Here, in my repository of unlived things
Lay visions and dreams that have yet to breathe
For the soul is a place of holding, release
All that is and has yet to be
I write not for approval, not for the hope of affirmation that my
words carry weight or any meaning. Rather, I write for the simple joy it
brings; for the clarity is bestows upon a clouded heart, a confused mind.
Tonight has been good, good for my spirit, for my soul. I’m
thankful for the realization that I have, in fact, been dishonest with myself.
Sometimes it takes loneliness and then a friend to evoke the feelings that lay
in these bones. But I have been lying to myself. I am not okay with this mere
act of breathing, living life with so much unknowing. I thought I found peace in
settling here (and I did, for a brief moment) only to find that I am restless and
yearn for so, so much more. I can’t help but admonish myself for my own
thoughts. Stupid. I feel like I have been so stupid. Of course, I want more! Of
course, I need to be free, not confined to an image or idea that I will be happy
if I do this or if I hold onto that responsibility.

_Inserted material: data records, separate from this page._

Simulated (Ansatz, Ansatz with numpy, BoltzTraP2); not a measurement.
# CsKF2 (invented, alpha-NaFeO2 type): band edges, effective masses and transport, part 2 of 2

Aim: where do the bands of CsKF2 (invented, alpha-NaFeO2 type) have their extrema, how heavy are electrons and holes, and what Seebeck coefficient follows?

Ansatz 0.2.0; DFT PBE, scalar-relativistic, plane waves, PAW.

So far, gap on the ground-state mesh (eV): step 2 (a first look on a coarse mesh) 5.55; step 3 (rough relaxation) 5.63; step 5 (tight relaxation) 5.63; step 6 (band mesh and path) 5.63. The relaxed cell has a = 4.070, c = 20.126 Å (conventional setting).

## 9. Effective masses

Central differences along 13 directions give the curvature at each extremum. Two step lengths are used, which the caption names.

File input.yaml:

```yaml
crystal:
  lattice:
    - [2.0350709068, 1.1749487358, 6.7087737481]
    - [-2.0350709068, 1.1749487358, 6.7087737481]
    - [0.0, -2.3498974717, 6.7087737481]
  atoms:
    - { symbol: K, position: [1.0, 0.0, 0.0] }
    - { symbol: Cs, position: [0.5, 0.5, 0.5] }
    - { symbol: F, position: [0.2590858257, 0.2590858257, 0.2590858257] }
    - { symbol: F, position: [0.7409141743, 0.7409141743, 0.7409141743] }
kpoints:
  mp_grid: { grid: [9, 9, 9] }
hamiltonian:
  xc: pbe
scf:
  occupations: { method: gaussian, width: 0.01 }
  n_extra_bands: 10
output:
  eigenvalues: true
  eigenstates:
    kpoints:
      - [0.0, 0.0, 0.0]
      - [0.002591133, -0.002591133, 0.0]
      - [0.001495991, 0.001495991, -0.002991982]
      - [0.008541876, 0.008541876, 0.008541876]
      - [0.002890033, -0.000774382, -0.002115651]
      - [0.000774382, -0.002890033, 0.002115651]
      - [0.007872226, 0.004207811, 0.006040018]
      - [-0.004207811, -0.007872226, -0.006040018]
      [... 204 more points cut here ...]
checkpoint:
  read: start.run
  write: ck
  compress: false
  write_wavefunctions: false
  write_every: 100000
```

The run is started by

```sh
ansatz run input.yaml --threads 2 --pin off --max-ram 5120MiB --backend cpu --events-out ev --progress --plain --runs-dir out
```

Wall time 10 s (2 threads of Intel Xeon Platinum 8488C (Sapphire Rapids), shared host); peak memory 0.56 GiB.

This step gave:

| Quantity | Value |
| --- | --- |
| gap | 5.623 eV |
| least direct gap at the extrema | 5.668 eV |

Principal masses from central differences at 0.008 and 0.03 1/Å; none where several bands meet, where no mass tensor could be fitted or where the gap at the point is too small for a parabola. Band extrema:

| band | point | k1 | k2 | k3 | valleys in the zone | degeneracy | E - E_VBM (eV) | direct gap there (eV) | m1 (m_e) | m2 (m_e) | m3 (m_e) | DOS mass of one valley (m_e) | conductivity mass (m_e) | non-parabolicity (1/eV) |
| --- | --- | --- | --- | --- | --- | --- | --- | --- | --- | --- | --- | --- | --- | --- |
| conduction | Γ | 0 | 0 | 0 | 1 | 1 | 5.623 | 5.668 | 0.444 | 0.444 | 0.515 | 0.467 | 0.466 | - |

The fireflies tonight were phenomenal. Driving through twisted back
roads and fields of countryside I saw a million little lights, a million small
reminders of beauty. Even though these tiny illuminations were fleeting they are
so existent and so very much alive.
The other night I rode my bike in and through the dark, back home
from the city and it was the most peace I had felt all day. In solitude, in
revelry of stars lighting the black, oil sky, I could breathe again.
We live by night
To see the stars
To grasp the dark
And claim what’s ours
And now, looking back at these short verses I wrote that night I
want to change “grasp” to “embrace”. A grasp is so momentary, so sure of the
promise of letting go. An embrace seems so much more lasting, even if it ends. In
time there comes an ending and it comes to all things. I want to know where my
beginnings are but I have been learning so much about endings, about losses and
how, I do need to grieve them and allow them to be for what they are. And I am
in a beautiful place, an uncharted yet safe place to live freely, courageously
and without reserve.
I am guided by a Light, maybe even a Pillar, and a Wandering Cloud.